In a major shift in electoral strategy, the U.S. Chamber of Commerce plans to launch an aggressive, $40 million campaign to defeat state and federal candidates who oppose their pro-industry agenda, starting with Senate Minority Leader Tom Daschle (D-S.D.).
Bill Miller, the head of the chamber’s political arm, charged that Daschle has “on occasion been supportive of the business community, but for the most part, he has been more of an obstacle than an ally.”
Miller said Daschle’s Republican opponent, former Rep. John Thune (S.D.), is a “great friend of the business community and we will do everything we can to be supportive of him.”
Dan Pfeiffer, a spokesman for Daschle, said Democrats hope to turn the chamber’s endorsement of Thune against him.
“Tom Daschle has taken on special interests for years, so we are not shocked when they target him for defeat,” Pfeiffer said.
Still, the chamber’s bold campaign against the top Democrat in the Senate reflects a quiet and important change in tactics for the nation’s largest business lobby.
Until recently, the Chamber of Commerce was reluctant to get drawn into close political contests involving incumbents like Daschle whom the business group might need down the road.
“There was always a frustration that they were the first ones at the door when they wanted a bill, but when it comes election time, they are nowhere to be found,” said one former Republican operative.
But in the past few years, the chamber has launched a well-organized effort to install business-friendly candidates to state Supreme Courts and attorney general offices.
Now the chamber plans to become a bigger player in House and Senate elections.
“The chamber used to be a broken-down Buick: They put out press releases and communicated with their members,” said another Republican campaign official. “Now they are entering the 21st century with real voter contact and a commitment to moving votes.”
The chamber’s decision to support Thune over Daschle is symbolic of the new approach to election-year politics.
According to the strategists with the business lobby, the chamber plans to use mail, phone and perhaps even television and radio spots to cast Daschle as an opponent of the business community.

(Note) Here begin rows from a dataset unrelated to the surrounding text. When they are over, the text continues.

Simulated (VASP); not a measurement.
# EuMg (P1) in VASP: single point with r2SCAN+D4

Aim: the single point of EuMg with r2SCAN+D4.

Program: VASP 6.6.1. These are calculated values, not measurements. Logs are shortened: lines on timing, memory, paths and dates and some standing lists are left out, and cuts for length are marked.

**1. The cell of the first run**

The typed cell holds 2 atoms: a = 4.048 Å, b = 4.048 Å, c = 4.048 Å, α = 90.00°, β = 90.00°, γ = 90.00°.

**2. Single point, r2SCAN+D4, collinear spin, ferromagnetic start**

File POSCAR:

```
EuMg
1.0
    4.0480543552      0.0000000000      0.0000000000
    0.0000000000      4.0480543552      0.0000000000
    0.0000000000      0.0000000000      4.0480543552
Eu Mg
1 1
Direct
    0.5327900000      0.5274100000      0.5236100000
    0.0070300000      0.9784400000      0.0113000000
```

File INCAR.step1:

The campaign will be run by Miller, along with GOP campaign veterans Stan Anderson and Scott Reed, and funded by contributions from the chamber’s 3 million business members.
Though the strategists behind the chamber’s campaign hope to defeat Daschle, they also hope to divert Democratic resources from other important races.
“It will have a big ripple effect,” said one Republican involved in the business campaign. “It will take a lot of national Democratic resources away from other states.”
The recently enacted campaign finance law may give outside groups like the Chamber of Commerce more of an ability to influence Congressional elections because the national political parties don’t have as much money to fund large advertising and get-out-the-vote campaigns.
“An opportunity exists to be a larger voice than in previous elections,” Miller said.
Established entities like the chamber could also be buttressed by a Federal Election Commission proposal last week that could ban so-called 527 organizations from funding media campaigns for Congressional candidates.
“Any time the 527 groups are weakened, our position is strengthened,” Miller said. “We are still going to be able to communicate.”
Daschle is not the only Democrat that the chamber has decided to target.
At a meeting last month, Chamber President Tom Donahue and the members of the board settled on a number of states and districts where the chamber will target its advertising and get-out-the-vote efforts.
Aside from Daschle, the chamber hopes to help Rep. George Nethercutt (R-Wash.) defeat Sen. Patty Murray (D), while ensuring that Sen. Lisa Murkowski (R-Alaska) is elected to another term against former Gov. Tony Knowles (D).
The chamber also will be active in open-seat races in North Carolina, South Carolina, Georgia and Florida.
On the House side, few targets have been selected because many Republican and Democratic challengers have yet to emerge.
However, the chamber plans to support the GOP candidates in the two open seats in Pennsylvania, as well as vulnerable Republicans Steve Pearce in New Mexico, Rick Renzi in Arizona and Jim Matheson in Utah.
To be sure, not all of the chamber’s targets are Republicans: The business group has decided to endorse Sen. Blanche Lincoln (D-Ark.).
“She has been a very strong friend of ours,” Miller said.